The major event was – they killed off their version of Amanda Waller. Bad guy just suddenly shot her in the head without warning. That was startling, I will admit, as it was no doubt intended to be. Since I get a little bit of money every time Amanda shows up on Arrow (or anywhere), her death was not a terribly pleasant surprise.

OTOH, this was a young, pretty, skinny Waller which is not how I saw the character. When I created the Wall, I saw her as a certain age and a certain heft for a variety of reasons. The bulk made her more physically intimidating. Also, I wanted a character who was unlike other comic book characters. Being black, middle aged, and plus-sized did that. I understood that this was the CW and that’s what the CW does – young and gorgeous is the rule of the day, every day. I did nott and do not object to their interpretation. And we have Viola Davis playing Amanda in the upcoming Suicide Squad movie and I’m looking forward to that. (The second trailer came out for the Squad movie as well recently and it’s looking real hot, IMO.)

There was another unexpected death in DC superhero TV-land this week and it was in the second episode of the new DC’s Legends Of Tomorrow. On the team is the CW version of Hawkman and Hawkgirl (you couldn’t call her Hawkwoman, CW?) and, lo and behold, they offed Hawkman this week. Well, boy howdee, that was a stunner.

I didn’t create Hawkman but I’d written him for a while (although it was alien Katar Hol rather than Carter Hall) so I did have a personal attachment to him. I’ll continue watching for now just to see where they go with all this but I’m not sure of its longevity.

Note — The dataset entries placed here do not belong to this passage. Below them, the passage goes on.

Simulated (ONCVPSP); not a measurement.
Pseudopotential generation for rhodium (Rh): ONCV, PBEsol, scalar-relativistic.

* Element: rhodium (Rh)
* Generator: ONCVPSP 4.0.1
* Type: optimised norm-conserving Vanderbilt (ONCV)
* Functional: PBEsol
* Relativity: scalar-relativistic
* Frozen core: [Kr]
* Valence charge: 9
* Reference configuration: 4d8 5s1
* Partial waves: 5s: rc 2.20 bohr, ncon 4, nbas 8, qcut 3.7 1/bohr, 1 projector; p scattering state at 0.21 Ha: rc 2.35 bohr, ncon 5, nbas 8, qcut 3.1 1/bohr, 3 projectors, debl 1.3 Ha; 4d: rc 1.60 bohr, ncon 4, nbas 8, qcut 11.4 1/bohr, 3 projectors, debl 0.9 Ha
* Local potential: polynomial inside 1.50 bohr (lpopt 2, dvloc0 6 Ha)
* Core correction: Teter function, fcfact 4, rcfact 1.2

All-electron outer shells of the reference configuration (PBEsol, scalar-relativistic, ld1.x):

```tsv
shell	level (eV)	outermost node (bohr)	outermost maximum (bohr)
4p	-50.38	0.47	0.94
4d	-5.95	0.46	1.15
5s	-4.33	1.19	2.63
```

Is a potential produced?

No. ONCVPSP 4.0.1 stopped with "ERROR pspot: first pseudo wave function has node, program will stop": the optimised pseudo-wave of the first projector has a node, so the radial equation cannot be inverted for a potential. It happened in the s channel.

The last event happened for me on Supergirl over on CBS rather than the CW. The main character is alright but, for me, the real draw is the Martian Manhunter, J’onn J’onzz. Tom Mandrake and I did a series on JJ in which we explored more of his society and culture. For example, it had been long established that, on Mars, J’onn had a wife and daughter who died. No one, however, had ever given them names, so I did. The daughter I named K’ym as a tribute to my late wife. On last week’s Supergirl episode, J’onn went into some of his past. He mentioned two daughters, one of whom was named K’ym.

That pleased me a lot. It was just a small thing but I know Kim would have been very pleased. I can almost hear her giggling and see her bouncing up and down with glee. Most pleasant.

So that was my week in Superhero TVland. How was yours?